Back to the Drawing Board for the Four-Day Work Week

Today, the Canadian National Broadcaster, which maintains transmission facilities for its citizens in Cascadia, aired a call-in show about the pros and cons (well, pros) of a 4-day work week. You can listen to it here. I listened to half of it on my long, long drive home from training a new farm manager how to thin these little apples:


Then I turned it off. Talk about a slap in the face. See, here’s the thing. If you want organic fruit (and I hope you do), you have, optimally, three weeks to thin your little baby apples, in order to get a crop next year. Otherwise, you get apples every second year. You can cheat a week or two, but not much, and fudging the timing comes with risk. The thinning takes a long, long time. 80% of the apples must be removed, in specific patterns, to get an optimal crop this year and an optimal crop next year. To get all this done, a four-day work week doesn’t cut it, when labour is in short supply and skilled labour even less so. So, if you want a four-day work week, it is predicated on others not having one, and to blithely discuss the increased leisure benefits of a shortened work week, and a related increase in productivity during those 4 days, is just ethically and socially untenable when your fellow citizens are excluded from that, the ones whose partner is the living Earth, where timing is determined by a solar clock, not by a human one. The ultimate solution might be to have an increased pool of farm labourers, but for that to happen, wages would have to increase, food-selling systems would have to change, and land use patterns would have to be transformed. I’m all for that, but in the meantime let’s remember that working by a solar clock, with the timing being out of your hands or control, is an honour and a pleasure. If urban life denies people that, that’s the issue that must be addressed, not the artificial shortening of a solar week. Of course, you can use eat non-organic apples, where the blossoms are poisoned off (to deny people labour and, with the savings, to compete in an unethical food supply system).

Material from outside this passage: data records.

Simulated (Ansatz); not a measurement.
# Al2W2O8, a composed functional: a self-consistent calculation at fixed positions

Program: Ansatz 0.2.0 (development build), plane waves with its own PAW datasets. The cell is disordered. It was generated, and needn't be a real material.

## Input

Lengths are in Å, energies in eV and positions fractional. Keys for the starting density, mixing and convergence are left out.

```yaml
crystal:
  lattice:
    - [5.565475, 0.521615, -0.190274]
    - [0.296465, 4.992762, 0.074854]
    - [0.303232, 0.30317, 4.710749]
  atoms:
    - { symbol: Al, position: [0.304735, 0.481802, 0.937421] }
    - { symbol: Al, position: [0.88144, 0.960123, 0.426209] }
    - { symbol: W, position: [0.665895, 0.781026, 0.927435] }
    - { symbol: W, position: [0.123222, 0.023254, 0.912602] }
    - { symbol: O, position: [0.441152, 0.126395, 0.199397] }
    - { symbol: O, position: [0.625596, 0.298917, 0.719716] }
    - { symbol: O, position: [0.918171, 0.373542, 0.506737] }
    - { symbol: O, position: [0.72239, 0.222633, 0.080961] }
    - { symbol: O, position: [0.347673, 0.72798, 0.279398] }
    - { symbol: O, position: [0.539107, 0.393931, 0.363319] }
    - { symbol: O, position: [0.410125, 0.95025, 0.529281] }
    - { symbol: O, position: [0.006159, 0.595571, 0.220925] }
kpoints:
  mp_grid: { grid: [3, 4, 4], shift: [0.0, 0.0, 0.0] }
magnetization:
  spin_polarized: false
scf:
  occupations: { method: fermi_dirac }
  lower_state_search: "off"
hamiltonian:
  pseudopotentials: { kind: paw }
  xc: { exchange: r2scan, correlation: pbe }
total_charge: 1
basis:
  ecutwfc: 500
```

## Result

Yes, the dwarf trees are to deny people labour as well, and to satisfy the banking system, that wouldn’t bankroll farming if it didn’t concentrate capital in as few hands as possible. So, if you want a four-day work week, change the banking system first, would you? Either that, or volunteer to help a farmer. The planet asks nothing less of us.

4 replies »

  1. Yes, “volunteer to help a farmer.” When I was “cut” to a three-day work week for a good part of a year, I helped a neighbouring plow snow, disc the fields, rake hay, take down old fences and put in new ones, etc. Actually, if it hadn’t been for the situation that limited me to the three-day week (we were dirt poor, though soil-rich–it would have been ideal.


  2. Living on the land is a 24/7/365 commitment. Like being a parent of people or animals. You sink your soul into it. It’s hard sometimes and rewarding in oh so many little ways. Much better for the soul than 40 hour a week cubicle life.


      • Mind you (he laughs), Jaon is a nice name, too. My Aunt Joan would have a good laugh with us, if she were still here. Hopefully, she is laughing along in spirit.